Context and Meaning XXI: Art and the Anthropocene

Context and Meaning is an annual graduate student conference organized by Art History graduate students at Queen’s University in Kingston, Ontario.

This year’s conference engages broadly with the complex interrelationship between art and the environment in the so-called human-geological era, or the ‘Anthropocene.’ Human forms of production such as the arts are an essential aspect of the Anthropocene and invite critique for the ways in which they use, destroy, exploit, and enhance the natural world. Central to the Anthropocene is the language used in academic discussions of it; the term ‘Anthropocene’ has been criticized, and other terms, such as ‘Capitalocene’ (Moore) and ‘Chthulucene’ (Haraway) have been suggested to highlight the impacts of economic systems or interspecies contact as central to our current time. How might art, art theory, and artistic representation, or a historical understanding of art navigate these terms? In what way might art serve to reconsider our relationship to the environment, and in what way does the notion of the ‘Anthropocene’ serve as a framework to understand our relationship to art?

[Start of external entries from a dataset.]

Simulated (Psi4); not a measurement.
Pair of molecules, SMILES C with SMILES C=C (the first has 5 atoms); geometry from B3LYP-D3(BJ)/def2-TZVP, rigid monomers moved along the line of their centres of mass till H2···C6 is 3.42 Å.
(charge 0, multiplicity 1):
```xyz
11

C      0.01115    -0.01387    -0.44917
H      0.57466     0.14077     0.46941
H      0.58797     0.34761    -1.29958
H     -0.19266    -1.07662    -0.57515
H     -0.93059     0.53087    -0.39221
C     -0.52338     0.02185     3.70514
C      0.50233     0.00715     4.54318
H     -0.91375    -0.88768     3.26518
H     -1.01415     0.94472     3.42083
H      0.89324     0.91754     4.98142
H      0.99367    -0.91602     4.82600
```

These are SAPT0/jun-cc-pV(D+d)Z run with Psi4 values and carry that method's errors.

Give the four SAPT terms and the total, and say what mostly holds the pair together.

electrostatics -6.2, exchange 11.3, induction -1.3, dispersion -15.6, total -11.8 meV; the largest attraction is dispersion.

Registering will give you a password to access the conference presentations that will be available in video format on the GVCA website – gvca.ca – from January 14th-January 29th, 2022.

The live Zoom panels will be held January 28th-January 29th, 2022. Please see the schedule and register to get the Zoom link.

We look forward to seeing you there!

Live panel schedule (all times are EST):

Friday, January 28th, 2022 — Day 1

10:25 – 10:30 AM Opening remarks: Dr. Ron Spronk, Professor of Art History, Graduate Chair, Queen’s University

10:30 – 12:00 PM Session One: Collapsing Ecologies

Chair: Dr. Joan Schwartz, Professor of Art History, Queen’s University

  • Mike Sockol, Duke University, Seeing Wilderness Again: Speculative Photography and Critical Ecology with the Extreme Ice Survey
  • Jeanne Blackburn, Concordia University, Feeling through the Anthropocene: an Immersion in the Aquatic Thinking of Joan Jonas and Jacynthe Carrier
  • Abigail Brown, University of Cambridge, “There Ain’t No Good News”: Sublimity and Apocalypse in Climate Change Photojournalism

12:00 – 1:00 PM Lunch Break

1:00 – 2:30 PM Session Two: Unsettling Landscapes

Chair: Dr. Norman Vorano, Associate Professor of Art History, and Head of Art History & Art Conservation, Queen’s University

  • Jill Price, Queen’s University, Looking to Art History to Help Unmake Anthropocenic Perspectives and Processes Towards Land
  • Jasmine Sihra, Concordia University, Exploring the Watery Paths from Aka Niviâna and Kathy Jetñil-Kijiner and back, or, Rise: From One Island to Another
  • Victoria Macbeath, McMaster University, Public Gardens and Biopower: The Halifax Public Gardens in the late nineteenth century

3:00-4:30 PM Session Three: De-Constructed Environments

Chair: Dr. Jennifer Kennedy, Associate Professor of Art History, Queen’s University

  • Jose Bawagan, Queen’s University, Sin Sol/No Sun (2020): Why micha cárdenas reminds us to go outside and play
  • Levi Bruce, Carleton University, An architectural intervention in Tommy Thompson Park
  • Peter Sproule, Queen’s University, Fashion Photography and the Kaiser-Wilhelm-Gedächtniskirche: Fashioning a Postwar German Landmark from War Ruins

5:00 PM Keynote Lecture: Synthetic Forever: White Suits, Fatbergs, and the Breathing Museum

Keynote Speaker: Dr. Kirsty Màiri Robertson, Director of Museum and Curatorial Studies; Associate Professor, Museum Studies, Western University

***

Saturday, January 29th, 2022 — Day 2

10:25 – 10:30 AM Opening remarks by Conference Co-Chairs: Briana Pellizzari-Lento and Benjamin Pulver, Queen’s University

10:30-12:00 PM Session Four: Class, Labour, and the Capitalocene

Chair: Dr. Antonia Behan, Assistant Professor of Art History, Queen’s University

  • Charlie Bond, Concordia University, The Capitalocene: Waste, Abstraction, and its Artwork
  • Lawrence Alexander, University of Cambridge, ‘X’ Marks the What? From Extractivism to ‘Cross-influence’ in Harun Farocki’s The Silver and the Cross (2010)
  • Sophia Kamps, Queen’s University, Hothouse Flowers: Class, Empire, and Environment in the Victorian Conservatory

12:00 – 1:00 PM Lunch Break

1:00 – 2:30 PM Session Five: Engaging with “the Trouble”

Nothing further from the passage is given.